When you're trying to get together all the last minute details, it is also important not to forget about safety.

The Consumer Product Safety Commission (CPSC) reports that in 2011 more than 3,500 Halloween-related injuries were reported. Those injuries included falls from ill-fitting costumes, impaired vision, and burns from halloween costumes.

In a controlled setting and under the supervision of the Bristol, VA Fire Department, News Channel 11 took four different Halloween costumes to see just how fire safe they are: Superman with a cape, a Snow White princess dress, Elmo, and a pirate costume with a hat.

The first one on the list was Sesame Street's most well known character. The Elmo costume was made of 100% polyester and under three minutes the shirt was almost completely disintegrated.

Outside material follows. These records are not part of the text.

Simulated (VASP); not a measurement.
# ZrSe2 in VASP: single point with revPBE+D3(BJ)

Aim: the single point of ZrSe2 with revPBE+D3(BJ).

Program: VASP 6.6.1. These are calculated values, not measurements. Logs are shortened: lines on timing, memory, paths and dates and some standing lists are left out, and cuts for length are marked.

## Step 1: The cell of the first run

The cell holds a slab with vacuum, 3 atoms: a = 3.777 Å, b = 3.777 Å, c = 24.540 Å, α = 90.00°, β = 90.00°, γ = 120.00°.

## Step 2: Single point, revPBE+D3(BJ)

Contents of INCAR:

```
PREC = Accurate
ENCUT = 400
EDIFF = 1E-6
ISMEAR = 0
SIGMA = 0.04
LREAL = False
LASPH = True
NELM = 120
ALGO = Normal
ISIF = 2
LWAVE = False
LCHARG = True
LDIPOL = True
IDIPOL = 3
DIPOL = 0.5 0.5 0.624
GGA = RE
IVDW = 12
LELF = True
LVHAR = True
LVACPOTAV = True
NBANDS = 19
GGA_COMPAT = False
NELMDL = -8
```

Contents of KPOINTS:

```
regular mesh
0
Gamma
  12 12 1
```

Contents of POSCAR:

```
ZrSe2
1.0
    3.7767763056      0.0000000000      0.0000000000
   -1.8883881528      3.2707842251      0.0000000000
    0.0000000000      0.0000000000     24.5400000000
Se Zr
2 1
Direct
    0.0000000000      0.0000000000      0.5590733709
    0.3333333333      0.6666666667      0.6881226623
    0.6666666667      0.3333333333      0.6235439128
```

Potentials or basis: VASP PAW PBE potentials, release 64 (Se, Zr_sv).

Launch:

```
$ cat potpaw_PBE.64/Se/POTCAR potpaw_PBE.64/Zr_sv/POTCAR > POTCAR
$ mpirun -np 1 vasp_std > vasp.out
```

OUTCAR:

"This is something that can be frightening, it can be devastating, and it can be fatal," says Bristol, VA Fire Chief J.C. Bolling. "We're in a world of man made fibers now polyester nylon anything synthetic when those materials burn it's like liquid petroleum".

Next, was a toddler's pirate costume. This costume was made with a majority of polyester but this time it was the hat that fell quick to the flame. In just one minute the hat was already halfway burned because of it's foam filling. Fillings like foam is a common material found in many halloween accessories like hats, masks, and wigs that can increase the potential to catch on fire. In addition, accessories are usually worn near the respiratory system that can have an even bigger impact compared to burns on the surface of a child's skin. "Anything that gets near your face or near your eyes you have potential of breathing in gases or inhaling with the flame being present and that can scorch your airway".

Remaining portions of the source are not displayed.